Today's lesson was on the nature of the church. We talked about how the church is not a democracy, but a kingdom with Christ as the King. It was well received. We also talked about promoting unity in the church and the importance of remaining on mission and not being distracted by conflict over useless arguments. When I asked them about some of the "opinion" areas that have led to conflict in their churches they responded with some familiar answers.
Money was one. How do we spend it? Who gets it? Another was positions and titles within the church. Some want the titles but don't want the work. Some want to hold onto their positions as "pastor" and will not delegate, so the church does not grow. Sounds all too familiar. The day ended with a discussion, of all things, about the role of women in the church. One pastor asked me if women could be preachers or if this was prohibited in scripture.

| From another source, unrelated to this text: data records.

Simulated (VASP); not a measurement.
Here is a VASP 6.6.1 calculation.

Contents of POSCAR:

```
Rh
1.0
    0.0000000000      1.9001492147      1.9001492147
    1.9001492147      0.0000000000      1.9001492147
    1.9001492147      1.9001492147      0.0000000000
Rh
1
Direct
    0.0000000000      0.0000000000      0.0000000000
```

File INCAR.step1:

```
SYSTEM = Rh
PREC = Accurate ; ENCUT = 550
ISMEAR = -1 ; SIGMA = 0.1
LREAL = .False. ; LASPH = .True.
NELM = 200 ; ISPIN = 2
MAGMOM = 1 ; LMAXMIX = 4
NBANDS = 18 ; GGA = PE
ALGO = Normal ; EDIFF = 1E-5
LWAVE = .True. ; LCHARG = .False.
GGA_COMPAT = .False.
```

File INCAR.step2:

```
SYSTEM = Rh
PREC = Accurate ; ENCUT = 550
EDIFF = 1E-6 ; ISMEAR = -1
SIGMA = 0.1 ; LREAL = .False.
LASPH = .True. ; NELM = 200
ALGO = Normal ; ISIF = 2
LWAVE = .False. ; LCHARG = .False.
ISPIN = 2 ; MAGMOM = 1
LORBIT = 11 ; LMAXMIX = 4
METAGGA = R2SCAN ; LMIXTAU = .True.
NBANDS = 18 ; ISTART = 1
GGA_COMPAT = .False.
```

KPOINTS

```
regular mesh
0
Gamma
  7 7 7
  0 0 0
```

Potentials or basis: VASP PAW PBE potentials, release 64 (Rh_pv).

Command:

He has seen women preaching on the television (Joyce Meier?) and wonders if it is correct or not. He thinks, "no." Another pastor has a cousin and an aunt that preach in the US. He said that, because the angels first appeared to women to announce the resurrection of Jesus Christ, that women today are authorized to preach.
Different country, same controversy.
We discussed it and, when pressed to do so, I gave them my opinion on the issue. Then I told them that this was a particularly good example of the very thing I said was so important - that we not allow tangential grey areas to prevent us from the mission of the church: evangelism and discipleship.